Many Thanks, WingLeung

wingleungchoi commented 8 years ago

Hi @boazsegev ,

I also found another pdf file faced the same error.

Warning: parser advnacing for unknown reason. Potential data-loss.
RuntimeError: Unknown PDF parsing error - maleformed PDF file?
from /Users/WLCHOI/.rvm/gems/ruby-2.2.3/gems/combine_pdf-0.2.16/lib/combine_pdf/parser.rb:80:in `parse'

Just sent an email with it. Many Thanks, 🙏 WingLeung

boazsegev commented 8 years ago

Hi WingLeung,

Thank you for sending me the second PDF file.
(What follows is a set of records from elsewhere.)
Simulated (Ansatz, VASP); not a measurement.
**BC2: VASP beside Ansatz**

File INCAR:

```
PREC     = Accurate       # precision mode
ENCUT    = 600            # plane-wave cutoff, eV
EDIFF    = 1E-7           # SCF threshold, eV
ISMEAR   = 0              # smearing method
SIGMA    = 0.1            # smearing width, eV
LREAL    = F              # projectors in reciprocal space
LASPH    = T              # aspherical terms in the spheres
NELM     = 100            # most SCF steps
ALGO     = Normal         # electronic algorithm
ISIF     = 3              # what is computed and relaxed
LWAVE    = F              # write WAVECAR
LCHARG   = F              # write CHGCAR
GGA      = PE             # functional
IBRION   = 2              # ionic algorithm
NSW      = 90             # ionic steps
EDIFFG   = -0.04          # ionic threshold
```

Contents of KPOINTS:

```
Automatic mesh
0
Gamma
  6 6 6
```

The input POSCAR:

I can't seem to replicate the error for the second file, on my system.

I noticed you are using version 0.2.16.

Can you try opening the second file using the latest version, 0.2.21?

wingleungchoi commented 8 years ago

Hi Bo,

I tried to use the but faced the similar error

pdf_url = "pdf_url"
pdf_data = Base64.encode64(open(pdf_url).read).force_encoding('UTF-8')
CombinePDF.parse(Base64.decode64(pdf_data).force_encoding('UTF-8'))
#===========
Warning: parser advnacing for unknown reason. Potential data-loss.
Warning: parser advnacing for unknown reason. Potential data-loss.
Warning: parser advnacing for unknown reason. Potential data-loss.
Warning: parser advnacing for unknown reason. Potential data-loss.
Warning: parser advnacing for unknown reason. Potential data-loss.
PDF is Encrypted! Attempting to decrypt - not yet fully supported.
Data raising exception:
 {:StrF=>:StdCF
 :CF=>{:StdCF=>{:CFM=>:AESV2
 :AuthEvent=>:DocOpen
 :Length=>16}}
 :StmF=>:StdCF
 :U=>"\n\xBF\x1F\xCF\x9DU\xC0B\xB7dS\x84\x80\xB0\xD4\x9B\x00\x00\x00\x00\x00\x00\x00\x00\x00\x00\x00\x00\x00\x00\x00\x00"
 :Length=>128
 :V=>4
 :O=>"\xE0\xE6\xD0M[v\\b\v\x9F\x8A\xC8\xB9\x0Fe^\xAAC\xDD\xD5\xA93\xA4\xF3\xD3LL]W\xC7\x1F\xEC"
 :P=>-1836
 :Filter=>:Standard
 :R=>4
 :indirect_generation_number=>0
 :indirect_reference_id=>26}
Data raising exception:
 {:StrF=>:StdCF
 :CF=>{:StdCF=>{:CFM=>:AESV2
 :AuthEvent=>:DocOpen
 :Length=>16}}
 :StmF=>:StdCF
 :U=>"\n\xBF\x1F\xCF\x9DU\xC0B\xB7dS\x84\x80\xB0\xD4\x9B\x00\x00\x00\x00\x00\x00\x00\x00\x00\x00\x00\x00\x00\x00\x00\x00"
 :Length=>128
 :V=>4
 :O=>"\xE0\xE6\xD0M[v\\b\v\x9F\x8A\xC8\xB9\x0Fe^\xAAC\xDD\xD5\xA93\xA4\xF3\xD3LL]W\xC7\x1F\xEC"
 :P=>-1836
 :Filter=>:Standard
 :R=>4
 :indirect_generation_number=>0
 :indirect_reference_id=>26}
RuntimeError: File is encrypted - not supported.
from /Users/WLCHOI/.rvm/gems/ruby-2.2.3/gems/combine_pdf-0.2.21/lib/combine_pdf/decrypt.rb:178:in `raise_encrypted_error'
boazsegev commented 8 years ago

Are you sure you sent me the correct file? I tried the code and I didn't get any errors...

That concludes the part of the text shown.